Or run - as root - the script ./doc/InstallationTest.pl which essentially does the same thing.


Getting started

A simple example work-flow for a trivial crawl job name 'aatest' might look like:

  1. Initialize database and configuration (needs root privileges)
    sudo combineINIT --jobname aatest
  2. Load some seed URLs like (you can repeat this command with different URLs as many times as you wish)
    echo 'http://combine.it.lth.se/' | combineCtrl load --jobname aatest
  3. Start 2 harvesting processes
    combineCtrl start --jobname aatest --harvesters 2

  4. Let it run for some time. Status and progress can be checked using the program 'combineCtrl --jobname aatest' with various parameters.

  5. When satisfied kill the crawlers
    combineCtrl kill --jobname aatest
  6. Export data records in the ALVIS XML format
    combineExport --jobname aatest --profile alvis

  7. If you want to schedule a recheck for all the crawled pages stored in the database
    combineCtrl reharvest --jobname aatest
  8. go back to 3 for continuous operation.

Once a job is initialized it is controlled using combineCtrl. Crawled data is exported using combineExport.

Detailed documentation

The latest, updated, detailed documentation is always available online.

Use scenarios

General crawling without restrictions

Same procedure as in section 2.2. This way of crawling is not recommended for the Combine system since it will generate really huge databases without any focus.
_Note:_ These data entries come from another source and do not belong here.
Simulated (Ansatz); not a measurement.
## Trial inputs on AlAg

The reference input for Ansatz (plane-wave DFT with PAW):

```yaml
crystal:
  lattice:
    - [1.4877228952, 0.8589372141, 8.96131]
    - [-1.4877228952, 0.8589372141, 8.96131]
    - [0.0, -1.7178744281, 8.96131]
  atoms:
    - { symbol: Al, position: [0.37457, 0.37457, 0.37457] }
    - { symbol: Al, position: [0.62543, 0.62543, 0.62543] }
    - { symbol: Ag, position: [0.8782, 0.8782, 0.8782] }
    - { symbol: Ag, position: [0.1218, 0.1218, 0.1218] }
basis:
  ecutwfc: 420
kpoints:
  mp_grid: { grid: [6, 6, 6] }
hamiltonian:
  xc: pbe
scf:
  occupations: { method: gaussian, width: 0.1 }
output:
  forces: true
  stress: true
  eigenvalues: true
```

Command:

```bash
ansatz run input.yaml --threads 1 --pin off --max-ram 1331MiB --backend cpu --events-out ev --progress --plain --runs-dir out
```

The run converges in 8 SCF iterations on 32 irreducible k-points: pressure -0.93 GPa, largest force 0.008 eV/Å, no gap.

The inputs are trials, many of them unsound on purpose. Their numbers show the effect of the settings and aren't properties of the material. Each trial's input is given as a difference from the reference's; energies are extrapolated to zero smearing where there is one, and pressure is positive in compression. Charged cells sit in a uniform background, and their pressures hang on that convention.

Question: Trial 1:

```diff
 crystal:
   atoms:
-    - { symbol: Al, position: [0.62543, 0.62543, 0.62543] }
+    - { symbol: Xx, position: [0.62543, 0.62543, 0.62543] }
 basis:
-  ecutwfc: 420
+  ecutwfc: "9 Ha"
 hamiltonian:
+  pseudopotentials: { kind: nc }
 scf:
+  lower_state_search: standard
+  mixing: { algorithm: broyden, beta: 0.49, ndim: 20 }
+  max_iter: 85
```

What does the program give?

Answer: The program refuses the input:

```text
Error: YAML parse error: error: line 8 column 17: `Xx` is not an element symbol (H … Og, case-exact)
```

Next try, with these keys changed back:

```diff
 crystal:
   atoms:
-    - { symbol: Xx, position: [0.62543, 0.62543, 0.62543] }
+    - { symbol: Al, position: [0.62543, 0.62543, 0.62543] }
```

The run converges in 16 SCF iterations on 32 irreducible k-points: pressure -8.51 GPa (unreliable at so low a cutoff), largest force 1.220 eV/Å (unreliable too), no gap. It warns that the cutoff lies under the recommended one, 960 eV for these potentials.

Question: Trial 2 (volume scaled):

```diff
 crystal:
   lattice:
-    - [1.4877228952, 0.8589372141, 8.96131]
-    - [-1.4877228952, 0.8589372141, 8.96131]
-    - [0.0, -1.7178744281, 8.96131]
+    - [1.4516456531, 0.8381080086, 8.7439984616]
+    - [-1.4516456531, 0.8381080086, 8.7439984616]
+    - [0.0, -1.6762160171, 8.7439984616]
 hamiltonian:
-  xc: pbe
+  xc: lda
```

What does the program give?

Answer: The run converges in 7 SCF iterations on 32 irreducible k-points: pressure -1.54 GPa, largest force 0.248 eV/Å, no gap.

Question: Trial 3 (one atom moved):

Focused crawling - domain restrictions

Create a focused database with all pages from a Web-site. In this use scenario we will crawl the Combine site and the ALVIS site. The database is to be continuously updated, ie all pages have to be regularly tested for changes, deleted pages should be removed from the database, and newly created pages added.
  1. Initialize database and configuration
    sudo combineINIT --jobname focustest

  2. Edit the configuration to provide the desired focus
    Change the <allow> part in /etc/combine/focustest/combine.cfg from
    #use either URL or HOST: (obs ':') to match regular expressions to either the
    #full URL or the HOST part of a URL.
    <allow>
    #Allow crawl of URLs or hostnames that matches these regular expressions
    HOST: .*$
    </allow>
    
    to
    #use either URL or HOST: (obs ':') to match regular expressions to either the
    #full URL or the HOST part of a URL.
    <allow>
    #Allow crawl of URLs or hostnames that matches these regular expressions
    HOST: www\.alvis\.info$
    HOST: combine\.it\.lth\.se$
    </allow>
    
    The escaping of '.' by writing '\.' is necessary since the patterns actually are Perl regular expressions. Similarly the ending '$' indicates that the host string should end here, so for example a Web server on www.alvis.info.com (if such a one exists) will not be crawled.

  3. Load seed URLs
    echo 'http://combine.it.lth.se/' | combineCtrl load --jobname focustest
    echo 'http://www.alvis.info/' | combineCtrl load --jobname focustest

  4. Start 1 harvesting process
    combineCtrl start --jobname focustest

  5. Daily export all data records in the ALVIS XML format
    combineExport --jobname focustest --profile alvis
    and schedule all pages for re-harvesting
    combineCtrl reharvest --jobname focustest

Focused crawling - topic specific

Create and maintain a topic specific crawled database for the topic 'Carnivorous plants'.

  1. Create a topic definition (see section 4.5.1) in a local file named cpTopic.txt. (Can be done by copying /etc/combine/Topic_carnivor.txt since it happens to be just that.)

  2. Create a file named cpSeedURLs.txt with seed URLs for this topic, containing the URLs:
    http://www.sarracenia.com/faq.html
    http://dmoz.org/Home/Gardening/Plants/Carnivorous_Plants/
    http://www.omnisterra.com/bot/cp_home.cgi
    http://www.vcps.au.com/
    http://www.murevarn.se/links.html
    

  3. Initialization
    sudo combineINIT --jobname cptest --topic cpTopic.txt

    This enables topic checking and focused crawl mode by setting configuration variable doCheckRecord = 1 and copying a topic definition file (cpTopic.txt) to
    /etc/combine/cptest/topicdefinition.txt.

  4. Load seed URLs
    combineCtrl load --jobname cptest < cpSeedURLs.txt

  5. Start 3 harvesting process
    combineCtrl start --jobname cptest --harvesters 3

  6. Regularly export all data records in the ALVIS XML format
    combineExport --jobname cptest --profile alvis
    and schedule all pages for re-harvesting
    combineCtrl reharvest --jobname cptest

root 2006-11-08